Tesco have started 2020 by reporting a fall in total group sales following significant restructure across Europe.
The retail giant has undergone what it calls “ongoing significant transformation” across Poland (where it has seen business simplified), the Czech Republic, Hungary and Slovakia. It is claimed that this may have contributed to the decrease in sales.
From the six weeks up until January 4th, Tesco total group sales within the UK and Republic of Ireland fell by 1.7%. During the Christmas period total sales were down 1.5% year-on-year to £21.03 billion.
This also follows a more general trend that has seen its three biggest competitors struggle with sales figures also.
Sainsburys, one of Tesco’s biggest rivals for example, experienced a 1% dip in shares as sales fell in their third quarter.
Tesco has also reported that its banking unit has stopped mortgage lending and plans to sell its mortgage portfolio in the near future. Despite this, the bank has bucked the trend of its retail owner and seen a 0.1% growth in the third quarter as well as 1.6% increase during Christmas.

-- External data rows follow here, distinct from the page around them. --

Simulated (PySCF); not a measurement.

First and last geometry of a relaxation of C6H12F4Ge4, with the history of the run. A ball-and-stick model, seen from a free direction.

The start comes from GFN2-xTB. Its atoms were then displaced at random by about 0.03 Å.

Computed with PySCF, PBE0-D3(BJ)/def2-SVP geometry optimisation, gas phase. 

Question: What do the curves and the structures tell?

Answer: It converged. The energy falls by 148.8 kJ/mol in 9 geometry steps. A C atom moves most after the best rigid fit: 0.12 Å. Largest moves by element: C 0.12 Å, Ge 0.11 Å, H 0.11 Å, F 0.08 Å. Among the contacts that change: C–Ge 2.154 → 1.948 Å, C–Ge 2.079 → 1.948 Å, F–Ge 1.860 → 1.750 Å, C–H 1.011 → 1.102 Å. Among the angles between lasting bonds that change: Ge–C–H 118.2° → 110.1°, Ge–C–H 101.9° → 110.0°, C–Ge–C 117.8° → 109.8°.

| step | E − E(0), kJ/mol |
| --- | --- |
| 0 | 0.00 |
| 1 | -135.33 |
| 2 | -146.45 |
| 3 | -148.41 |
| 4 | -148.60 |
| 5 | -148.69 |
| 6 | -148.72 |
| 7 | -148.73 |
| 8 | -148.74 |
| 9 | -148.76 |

Tesco CEO David Lewis remains positive as he commented:
“In a subdued UK market we performed well, delivering our fifth consecutive Christmas of growth. In our Centenary year, our customer proposition was compelling, our product offering very competitive and thanks to the outstanding contribution of our colleagues, our operational performance was the best of the last six years.”
Following the usual heavy spending over Christmas, Tesco has dropped the prices of several products this January to attract more cash-strapped customers back into stores.